The ‘which way round?’ questions are never as harmless or as innocent as they look. And they look strange in a language like English that doesn’t do inflections. The answers are no less strange.
Which end do you peel a banana from?
Which way round do you put toilet rolls in the wall holder?
Which way round do you park you car in relation to the curb?
For example, the question: ‘Which way round do you sit in the office in relation to the window?’ can have for an answer:
I sit side-on to the window.
I sit facing the window.
I sit with my back to the window.
I sit at an angle to the window.
We could force all answers to follow one pattern, as I am sure is the case in many languages, but three of the four would sound – well, ‘forced’. The grammar of say: ‘Put the knives and forks in the drawer sharp end first,’ is challenging on account of its simplicity (when I was little, I was taught to hand a knife to another person with the sharp end towards me, that is, with the sharp end away from the person to whom I was handing it).
Negotiating the bends and corners of such grammar causes as much mental fatigue to speakers of little faith in their linguistic capabilities as rotating a triangle in the coordinate planes through 90 degrees about the origin does to a student of literature. But once the grammatical code has been cracked, the serious business begins.
They are Swiftian questions. When Gulliver is shipwrecked on the island of Lilliput, he learns that the empires of Lilliput and Blefuscu had gone to war over which end was the correct end to break a boiled egg at. Inevitably, some of my students say that the big end is the logical way to break an egg at, others, the little end.
From ‘logical’ the debate goes to ‘normal’. Sometimes it is the other way round. There can’t be anything logical about any of this business because bivalent logic admits only ‘true or false’ or ‘valid or invalid’ for an answer, but I accept that the word ‘logical’ is used loosely. ‘Normal’ is a different story. ‘Normal’ promptly leads to ‘the right way’ and ‘the wrong way’ (compare ‘dexterous’ – right-handed but also skillful, adroit, and ‘sinister’ – left-handed but also ominous). By now we are really going places.
As in Swift, we could be talking about whether transubstantiation takes place at an altar or it is just hocus pocus (Swift uses the egg ends to allude to the differences between the Catholics and Protestants). Someone will inevitably chip in with a line that tilting your soup bowl away from you is the posh way of doing it while tilting it towards you is the common way. How about slicing a tomato? Green end nearest you or green end facing down, or holding your tomato green end uppermost and slicing it thus? One way is practical, another positively wasteful. Which is which? Then, there is the trolley in the check-out aisle: narrow end towards you to make loading and unloading easier (naff) or narrow end away from you (to effect an exit in a dignified pose). Put the coat on left arm first or right arm first (is this a gender difference?).

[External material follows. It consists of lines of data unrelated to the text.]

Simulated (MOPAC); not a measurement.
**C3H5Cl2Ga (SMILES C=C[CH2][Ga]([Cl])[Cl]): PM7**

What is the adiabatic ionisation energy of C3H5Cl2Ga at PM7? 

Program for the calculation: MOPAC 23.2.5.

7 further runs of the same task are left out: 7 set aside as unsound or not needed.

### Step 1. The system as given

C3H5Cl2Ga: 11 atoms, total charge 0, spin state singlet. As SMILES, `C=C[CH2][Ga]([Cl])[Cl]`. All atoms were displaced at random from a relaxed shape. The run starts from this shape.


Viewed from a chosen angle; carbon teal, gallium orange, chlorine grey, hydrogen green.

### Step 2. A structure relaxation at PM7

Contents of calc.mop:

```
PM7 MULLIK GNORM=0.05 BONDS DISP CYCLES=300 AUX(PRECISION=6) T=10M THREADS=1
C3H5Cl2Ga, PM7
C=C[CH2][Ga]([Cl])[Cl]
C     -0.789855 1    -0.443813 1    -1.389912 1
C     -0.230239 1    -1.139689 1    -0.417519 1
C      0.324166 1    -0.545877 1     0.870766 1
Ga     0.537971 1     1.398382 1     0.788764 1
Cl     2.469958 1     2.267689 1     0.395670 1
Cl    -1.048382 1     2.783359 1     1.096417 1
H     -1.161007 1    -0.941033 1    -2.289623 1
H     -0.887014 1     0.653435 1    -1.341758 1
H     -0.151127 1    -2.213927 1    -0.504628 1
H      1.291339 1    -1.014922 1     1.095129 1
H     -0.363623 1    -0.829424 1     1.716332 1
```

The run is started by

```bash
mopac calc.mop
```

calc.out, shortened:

These are silly divisions with strong underlying convictions, and Swift was a sharp observer to notice that answers to questions of the ‘which way round’ or ‘which end first’ type polarize us on many levels. Small cracks conceal big schisms. What we call a force of habit may only be a fig leaf. Speaking of relations and stretching the analogy a little, the mathematical relation congruence modulo 2 partitions the set of integers into two non-overlapping sets: ‘even’ and ‘odd’.
Which end do you peel a banana from?
Which way round do you put toilet rolls in the wall holder?
Which way round do you park you car in relation to the curb?
For example, the question: ‘Which way round do you sit in the office in relation to the window?’ can have for an answer:
I sit side-on to the window.
I sit facing the window.
I sit with my back to the window.
I sit at an angle to the window.
We could force all answers to follow one pattern, as I am sure is the case in many languages, but three of the four would sound – well, ‘forced’. The grammar of say: ‘Put the knives and forks in the drawer sharp end first,’ is challenging on account of its simplicity (when I was little, I was taught to hand a knife to another person with the sharp end towards me, that is, with the sharp end away from the person to whom I was handing it).
Negotiating the bends and corners of such grammar causes as much mental fatigue to speakers of little faith in their linguistic capabilities as rotating a triangle in the coordinate planes through 90 degrees about the origin does to a student of literature. But once the grammatical code has been cracked, the serious business begins.
They are Swiftian questions. When Gulliver is shipwrecked on the island of Lilliput, he learns that the empires of Lilliput and Blefuscu had gone to war over which end was the correct end to break a boiled egg at. Inevitably, some of my students say that the big end is the logical way to break an egg at, others, the little end.
From ‘logical’ the debate goes to ‘normal’. Sometimes it is the other way round. There can’t be anything logical about any of this business because bivalent logic admits only ‘true or false’ or ‘valid or invalid’ for an answer, but I accept that the word ‘logical’ is used loosely. ‘Normal’ is a different story. ‘Normal’ promptly leads to ‘the right way’ and ‘the wrong way’ (compare ‘dexterous’ – right-handed but also skillful, adroit, and ‘sinister’ – left-handed but also ominous). By now we are really going places.
As in Swift, we could be talking about whether transubstantiation takes place at an altar or it is just hocus pocus (Swift uses the egg ends to allude to the differences between the Catholics and Protestants). Someone will inevitably chip in with a line that tilting your soup bowl away from you is the posh way of doing it while tilting it towards you is the common way. How about slicing a tomato? Green end nearest you or green end facing down, or holding your tomato green end uppermost and slicing it thus? One way is practical, another positively wasteful. Which is which? Then, there is the trolley in the check-out aisle: narrow end towards you to make loading and unloading easier (naff) or narrow end away from you (to effect an exit in a dignified pose). Put the coat on left arm first or right arm first (is this a gender difference?).
These are silly divisions with strong underlying convictions, and Swift was a sharp observer to notice that answers to questions of the ‘which way round’ or ‘which end first’ type polarize us on many levels. Small cracks conceal big schisms. What we call a force of habit may only be a fig leaf. Speaking of relations and stretching the analogy a little, the mathematical relation congruence modulo 2 partitions the set of integers into two non-overlapping sets: ‘even’ and ‘odd’.